There is no magic behind how a search engine decides how to list its results. It is all done automatically through an algorithm based on information taken from the websites. True what information is taken and how the algorithm works is kept strictly confidential and changes frequently, but for the average business there are basic rules which are really common sense. These search results are termed "Organic" and the best sort because they are recognized as being Google's choice and relatively honest.
There are two parts to getting well placed by the search engines.
Your site needs to have content which uses the key words and phrases that most people would use to find your specific type of business or service.
Your website needs to be accessible to the automatic programs search engines use to "read" your site. These programs known as Bots or Spiders crawl through your site on a regular basis and constantly update what the search engine "knows" about your site.
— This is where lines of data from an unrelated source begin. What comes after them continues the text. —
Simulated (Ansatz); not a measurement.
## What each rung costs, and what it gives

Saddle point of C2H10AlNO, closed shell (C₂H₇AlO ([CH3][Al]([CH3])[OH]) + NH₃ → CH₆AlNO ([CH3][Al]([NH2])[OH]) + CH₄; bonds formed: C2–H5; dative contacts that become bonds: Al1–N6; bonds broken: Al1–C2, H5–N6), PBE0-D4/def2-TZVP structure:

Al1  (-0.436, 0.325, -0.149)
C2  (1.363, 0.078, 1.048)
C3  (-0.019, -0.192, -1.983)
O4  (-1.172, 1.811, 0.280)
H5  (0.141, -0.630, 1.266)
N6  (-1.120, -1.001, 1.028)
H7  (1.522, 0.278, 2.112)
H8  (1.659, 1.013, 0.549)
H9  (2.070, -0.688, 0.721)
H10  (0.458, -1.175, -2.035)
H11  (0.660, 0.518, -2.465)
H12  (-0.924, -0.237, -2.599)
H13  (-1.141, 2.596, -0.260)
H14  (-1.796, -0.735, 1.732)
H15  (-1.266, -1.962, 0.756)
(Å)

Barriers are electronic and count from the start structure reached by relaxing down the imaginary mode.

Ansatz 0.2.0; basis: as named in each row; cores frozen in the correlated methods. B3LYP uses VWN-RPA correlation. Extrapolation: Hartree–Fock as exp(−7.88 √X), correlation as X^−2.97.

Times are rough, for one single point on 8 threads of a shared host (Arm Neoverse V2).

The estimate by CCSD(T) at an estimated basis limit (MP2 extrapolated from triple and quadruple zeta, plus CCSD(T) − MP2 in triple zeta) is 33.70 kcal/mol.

Get these two items working well and you will have the best chance of rating well. Building ion these rules further guidance is available to ensure the best results. So here is the short version of my check list:
The hidden site "meta" key words and description are not directly used by the search engines (they were frequently misused) but having them accurately represent the site and match the site content will improve your sites credibility. So tell the truth and be precise about your meta description and key words.
If your business is local, be sure to register it as a local business with all the web based services, particularly Google. This will almost guarantee your business on page 1 of the local search. Registration is free and easy, so don't get spammed by companies wanting to charge lots of money to do it for you.
The rate at which the engines scan or index your site depends on how frequently you change it. So if you never change the content, you only get indexed occasionally, change it daily and you get indexed much more frequently. This gives you more chance to get topical information linked to your site. You might be thinking "what is the value in me changing the content on my site because my business remains the same" well one answer is that Google can label your site static and stale in which case it will not rate you highly. Remember Google likes fresh topical content.
Search engines also look for links to and from your site. So there is value, particularly if you're a local business, in sharing links to and from complimentary businesses in your area and also links to recognized resources. Not only do you stand a chance of getting referrals' from other local businesses but Google will rate you as a source of local information and having more sites that recommend you.
There is a special type of link to your site known as "Back-links", these are links to a specific article on your site that somebody has used in either a comment or blog. Google really likes these as it uses them to conclude that your content is valuable enough for somebody to reuse and quote you. Getting this type of link is difficult but well worth the effort.
There is another way of getting on the first page of Google, pay for an advertisement. Normally you pay each time someone clicks on your advert and the price depends on the current market rate and can be dynamic at placement. The down side of this relatively inexpensive strategy occurs because Google clearly label your link as an advertisement and plac3e them in special places know for this type of link.
To set expectation about what can be reasonably achieved let's assume you are an honest business in your community with a modern website, this should grant you a first page listing on Google for anybody local who searches for your prime business function. This is because the local search results will favor local businesses, just like the local phone book listings would do. With some reasonable care and attention following the rules you should be able to get in the first couple of local results and rate well for searches for phrases similar to your business name, your specialty and your own name.